What the ….
Donuts Always Win is a personal collection of weight loss antics, observations and currently, a daily photo blog of everything being shoved into the mouth of a food-loving girl who's fought calories, fat grams and exercise all her life...and lived to tell about it.

Archive for January 7th, 2010

Have you ever had a problem and not known you’ve had a problem until someone mentions it? Maybe you’re always tapping your pencil when you think. Or pacing the room when you’re nervous. Or randomly stealing silverware from fancy restaurants. Whatever your vice, when it’s brought up, brought out into the open, it’s almost see it as a problem at first. After all, this is how I behave. It happens for some subconscious reason to keep me safe (even the kleptomania). And it’s very hard to change.

I know you’re thinking that I steal things for fun. Not true. My problem is that I have been, for much of my natural-born life, unable to accept personal compliments. There are very, very few things that, when commented upon by an outside person in a positive manner, I am able to take at face value. My writing skills and creativity are the only things I can accept. (why? Because I’m a creative genius and I’m underappreciated).

Retrieving my mail Tuesday after school, the secretary commented on how I look like I’m ‘thinning in the middle’. She’s shorter than me, so I didn’t assume I had a growing bald spot. She made curvy motions down the length of her torso, so common sense led me to deduce she meant my lump of clay was being shaped into something slightly human.

“Are you sure you don’t need new glasses?”

She giggled. “I’m sure. I actually noticed it earlier today but was too busy to say anything.”

“I’m not sure what there is to notice.”

She punched my arm. You’re looking thinner through the middle. Like something’s going on.”

“Something’s going on for sure,” I said. “Trying not to buy a bigger pant size after the holidays is what’s going on.”

She shook her head at me. “No, I mean it. You’re looking good. Whatever you’re doing is working.”

I’d just spent two weeks scarfing too much food and doing zero exercise. True, I’d walked twice since Monday, but doubted it had anything to do with her perception.

“Great! I’ll keep eating junk food in front of the tv! I’m so glad you gave me the go-ahead!”

She leveled a serious stare at me. “Hey. Just say ‘thank you’ and get it over with, ok? You look good. Stop trying to convince me to change my mind.”

Her words were painfully familiar. I’d heard them from a friend once, years ago, when I lost forty pounds through hard work. He’d complimented me, I’d trashed myself in some form and he’d chastised me for not accepting the compliment. “Just say ‘thank you,’” he’d said. “If you make a smart-ass compliment, it’s like you don’t trust my judgment to notice things.”
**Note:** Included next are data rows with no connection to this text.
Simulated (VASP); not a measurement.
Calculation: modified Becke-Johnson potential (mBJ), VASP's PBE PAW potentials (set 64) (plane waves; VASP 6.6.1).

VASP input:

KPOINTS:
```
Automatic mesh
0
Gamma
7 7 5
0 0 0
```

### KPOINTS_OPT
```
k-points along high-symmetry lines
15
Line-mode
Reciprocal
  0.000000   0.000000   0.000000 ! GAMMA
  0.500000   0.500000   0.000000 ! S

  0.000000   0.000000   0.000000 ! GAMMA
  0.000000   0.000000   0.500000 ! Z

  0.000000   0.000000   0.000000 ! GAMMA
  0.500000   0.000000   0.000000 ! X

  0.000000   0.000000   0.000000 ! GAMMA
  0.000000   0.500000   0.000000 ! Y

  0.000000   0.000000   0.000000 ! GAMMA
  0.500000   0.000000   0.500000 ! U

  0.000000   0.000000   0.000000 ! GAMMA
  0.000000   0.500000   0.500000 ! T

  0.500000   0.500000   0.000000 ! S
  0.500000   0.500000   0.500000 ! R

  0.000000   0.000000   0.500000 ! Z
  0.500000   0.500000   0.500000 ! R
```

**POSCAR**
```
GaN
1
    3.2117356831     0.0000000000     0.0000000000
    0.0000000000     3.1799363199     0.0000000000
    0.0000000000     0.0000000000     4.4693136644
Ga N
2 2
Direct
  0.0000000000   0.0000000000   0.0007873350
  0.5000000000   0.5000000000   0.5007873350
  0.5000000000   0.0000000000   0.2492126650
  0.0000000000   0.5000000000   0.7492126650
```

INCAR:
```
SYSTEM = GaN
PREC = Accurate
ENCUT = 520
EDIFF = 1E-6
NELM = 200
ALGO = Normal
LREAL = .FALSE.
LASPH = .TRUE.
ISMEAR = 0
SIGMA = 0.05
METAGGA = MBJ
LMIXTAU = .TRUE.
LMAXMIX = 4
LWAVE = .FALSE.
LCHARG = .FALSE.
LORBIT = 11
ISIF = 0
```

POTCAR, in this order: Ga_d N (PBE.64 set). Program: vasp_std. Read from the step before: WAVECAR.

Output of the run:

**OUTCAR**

I didn’t want to second-guess his observation, so I’d quietly thanked him and moved on with my day. Likewise, I thanked the secretary and headed back to my room, deep in thought why I can’t take compliments. I came up with a two-fold reason: one, if I don’t feel the compliment is true, I can’t agree with it. I generally don’t go along with things in general that I don’t agree with without some type of feedback, so why would I agree that I look thinner if I feel like a beached whale? And the second reason, I think, goes way back: protection. Mean girls in school gave compliments only to have them twisted when you accepted them. If they said your hair looked nice today, they’d follow it with “nice for a rat’s nest, that is.” Or if they mentioned your eyeshadow color, you immediately ran to the bathroom and scrubbed it off with those lovely sandpaper-based paper towels. The worst were weight comments: love those pants! (they make them in your size?). Love that sweater! (look what the thrift store has now!). Pretty prom dress! (I know it’s a hand-me-down, I’ve seen it before.) Your cookies are delicious! (and you shouldn’t be eating them.)

The smarminess of their tone still echoes in my head. When anyone–even an honestly nice adult person far removed from my growing-up days makes a positive comment, I hold my breath and wait for the punch line, expecting a rim shot and howling laughter from the other mean girls in a pack (ever notice they can’t travel alone?). It’s easier for me to hate on myself and control the situation than it is for me to allow their compliment to glimmer, even if for a second, with the potential for belief only to have it snapped away by their slobbery jaws.

If I’d only have lost a fraction of a pound or not have felt I was bursting at the seams I might have smiled and agreed, if only half. But there’s more to being a fat girl than just the weight. There’s all kinds of mental baggage, ingrained habits, ways of thinking and behaving that come from years of protecting ourselves from bullies that takes just as long to undo as it takes to take off the weight. One without the other will never lead to success, so not only do I need to start acting and eating like a healthy person, I need to start thinking like one. Far easier said than done.